Pemptousia and OCN have entered a strategic partnership to bring Orthodoxy Worldwide. Greek philosophers from Ionia considered held that there were four elements or essences (ousies) in nature: earth, water, fire and air. Aristotle added ether to this foursome, which would make it the fifth (pempto) essence, pemptousia, or quintessence. The incarnation of God the Word found fertile ground in man’s proclivity to beauty, to goodness, to truth and to the eternal. Orthodoxy has not functioned as some religion or sect. It was not the movement of the human spirit towards God but the revelation of the true God, Jesus Christ, to man. A basic precept of Orthodoxy is that of the person – the personhood of God and of man. Orthodoxy is not a religious philosophy or way of thinking but revelation and life standing on the foundations of divine experience; it is the transcendence of the created and the intimacy of the Uncreated. Orthodox theology is drawn to genuine beauty; it is the theology of the One “fairer than the sons of men”. So in "Pemptousia", we just want to declare this "fifth essence", the divine beaut in our life. Please note, not all Pemptousia articles have bylines. If the author is known, he or she is listed in the article above.
George Mantzaridis, Professor Emeritus, Theological School, Aristotle University of Thessaloniki
While the Samaritan woman was talking to Christ, she basically didn’t understand what he was saying. He was talking on the level of eternal life. She automatically transferred what she heard to the level of this transitory life. There was no meeting point. This point was created through a ‘sign’- a miracle- that Christ revealed to her. He said, ‘Go and fetch your husband and come back here’. She replied that she didn’t have a husband. Then Jesus said to her, ‘You’re quite right in saying that you don’t have a husband. You’ve had five and the one you have now isn’t your husband. It was true, what you said’.
The words of the Lord shifted the Samaritan woman onto another level. They presented her with new opportunity, one not defined by rational necessity. They offered her the prospect of perpendicular vision and reference. The woman then abandoned the existential problem of water, or rather forgot it completely, as is clear from the rest of the narrative, and asked for another problem to be solved, for another thirst to be slaked, her metaphysical thirst.
She says, ‘Sir, I see you’re a prophet. Our fathers worshipped God on this mountain, but you [the Jews] say that Jerusalem’s the place where God should be worshipped’. Then she’s granted a great revelation: ‘The time’s coming, and has already come, when those who truly worship the Father will do so “in spirit and truth”. God is Spirit and those who worship Him should worship in Spirit and Truth’. People become those who believe and worship. When they believe in and worship God ‘in Spirit and Truth’, they also become, to some extent like Him. They become spiritual and real.
The religious belief of the woman then comes to the fore and she says, ‘I know that the Messiah- that is Christ- will come and that when he comes he’ll explain everything to us’. And Christ tells her, ‘You’re speaking to him’.

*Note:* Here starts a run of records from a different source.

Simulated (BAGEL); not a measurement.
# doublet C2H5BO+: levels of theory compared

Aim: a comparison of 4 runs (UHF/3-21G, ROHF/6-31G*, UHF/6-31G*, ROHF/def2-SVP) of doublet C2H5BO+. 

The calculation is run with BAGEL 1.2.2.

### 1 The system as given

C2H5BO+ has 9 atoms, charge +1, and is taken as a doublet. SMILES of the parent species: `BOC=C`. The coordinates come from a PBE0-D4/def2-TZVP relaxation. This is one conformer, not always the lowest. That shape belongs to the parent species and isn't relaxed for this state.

This revelation which the Samaritan woman was given coincided with the surprise experienced by Christ’s disciples, who arrived there at that moment. They were puzzled as to why their Teacher was talking to this woman. And this surprise of theirs was a useful ‘sign’. It was a preparation that would help them understand that the Gospel they were to preach transcends strict racial, social and religious boundaries.
The more people devote themselves to the concerns of this life, the more they’re anchored in the things of this world and forget their more profound needs. But when, for whatever reason, their deeper spiritual disquiet is aroused and they recognize that there is an answer to the forgotten and often rejected existential question in their hearts, they then forget their everyday needs and reject their worldly cares.
‘The woman left her pitcher there, went into the city and told people: “Come and see a man who told me everything I’ve ever done in my life. Maybe he’s the Messiah”’. Obviously, the woman herself was convinced that He was the Messiah, because that’s what she’d come to tell the people in her town. She wanted to share her great joy with them. But, being human, she also perhaps wanted to have the fulfilment of their common expectation confirmed by others. And her confirmation came with the experience afforded to her fellow-citizens from their own encounter with Christ. A joy shared is twice a joy. Joy that belongs to everyone and each one. ‘We no longer believe because of what you said, since we’ve heard for ourselves and know that this is truly Christ, the Saviour of the world’.
Real faith doesn’t depend on report or information but on personal experience. ‘Taste and see that the Lord is good’ says the Psalmist. ‘Come and see’, says Philip to Nathaniel. Unless you see God in your life, say the Fathers of the Church, don’t expect to see Him after you die. It’s here that our spiritual receptors are tuned to receive God and to perceive the riches of His kingdom.
People today, in particular, have closed down their spiritual receptors and have nothing at all to do with spiritual reality. By and large, nothing surprises them anymore, nothing in their everyday lives, because they’ve computerized their lives and turned them into mind-numbing routine. In the same way as it would be a catastrophe for a priest to just get used to the Divine Liturgy and the services he performs, so for each person it’s a disaster if they get used to their everyday lives and become indifferent to the opportunities and surprises they’re being offered.
Human life is a function that lasts as long as we’re here. And it’s full of small and great surprises, positive and negative. The positive ones we often see negatively, and the negative ones we could view and experience positively. Anyone who retains the ‘living water’ which was poured into them at Baptism can experience their daily routine creatively, with all the positive and negative surprises, slaking their thirst with ‘the living water’, absorbing the truth of eternal life and giving meaning and substance to evanescence.